84, Peak Forest to Miller's Dale by Monk's Dale and back by Wormhill, 7th February, 2016
The four miles or so from Peak Forest to Miller’s Dale through Dam Dale, Hay Dale, Peter Dale and Miller’s Dale has to be one of the most beautiful stretches of walking anywhere in the Peak District. I parked up on the edge of Peak Forest where there is a small lay-by by a derelict building. From there I walked down to the village centre and left down Damside Lane past the wonderfully named Parish Church of Charles King & Martyr. After Damside Farm the way goes left and almost immediately afterwards right to go down a long field to Dam Dale Farm where a narrow path skirts along the side of a huge cowshed (very full of beasts today). Then it is just glorious down through the green pastures of Dam Dale, into Hay Dale where the valley deepens and starts to get a little woody, over the road at Dale Head into he today rather waterlogged Peter Dale and finally the beautiful mossy woods of Miller’s Dale where progress is slowed by the roughness and slipperiness of the limestone pathway but it is all so lovely you wouldn’t want to rush. At the end of Monk’s Dale there is a bridge over a river after which a path climbs up and down again to deposit you on the road by the church in Miller’s Dale.
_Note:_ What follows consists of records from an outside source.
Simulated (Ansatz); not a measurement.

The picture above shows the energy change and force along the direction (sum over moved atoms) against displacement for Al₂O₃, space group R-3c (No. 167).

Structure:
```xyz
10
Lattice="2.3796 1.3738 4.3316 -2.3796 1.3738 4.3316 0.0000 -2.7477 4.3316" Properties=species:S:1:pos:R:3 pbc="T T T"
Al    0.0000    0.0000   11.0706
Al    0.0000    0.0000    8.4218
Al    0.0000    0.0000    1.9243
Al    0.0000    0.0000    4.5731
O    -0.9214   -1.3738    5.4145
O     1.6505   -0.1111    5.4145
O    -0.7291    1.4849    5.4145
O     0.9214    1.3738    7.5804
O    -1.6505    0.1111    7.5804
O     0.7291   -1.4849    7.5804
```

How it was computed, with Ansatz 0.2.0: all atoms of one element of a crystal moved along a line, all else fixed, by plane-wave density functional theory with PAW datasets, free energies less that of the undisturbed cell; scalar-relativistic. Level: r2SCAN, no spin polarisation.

Here you cross the road and head towards the pub but follow a footpath sign right before you get to it, cross the Wye on a bridge and head uphill to the Monsal Trail. It was at this point I realised I had just over two hours of daylight left so I didn’t hand about. I followed the Monsal Trail west, over a big viaduct, past the old station and the old lime kilns and over a second, smaller viaduct. Just after the second viaduct there is a footpath leads down the hill into Chee Dale and straight back out of it up into Wormhill. I walked briskly north through the village only pausing briefly to glance at the memorial to James Brindley who was born nearby and the old stocks by the roadside. Where the main road turned left I carried on into Hargatewall. To where a track goes off to the right through Hayward Farm. Bad news. There is a big fierce dog at this farm. Good news, He (or she, I didn’t hang about to investigate) is attached to a chain and was reduced to squealing in frustration at not being able to eat me. After about a kilometre this track turns left but the public footpath carries straight on downhill across fields. But there is no signposting of any kind so you need to have vour wits about you and be paying attention to the map. Pretty soon I was back down at Dale Head with very little daylight left at all but with more brisk walking, now retracing my steps, I was soon back at Damside Lane.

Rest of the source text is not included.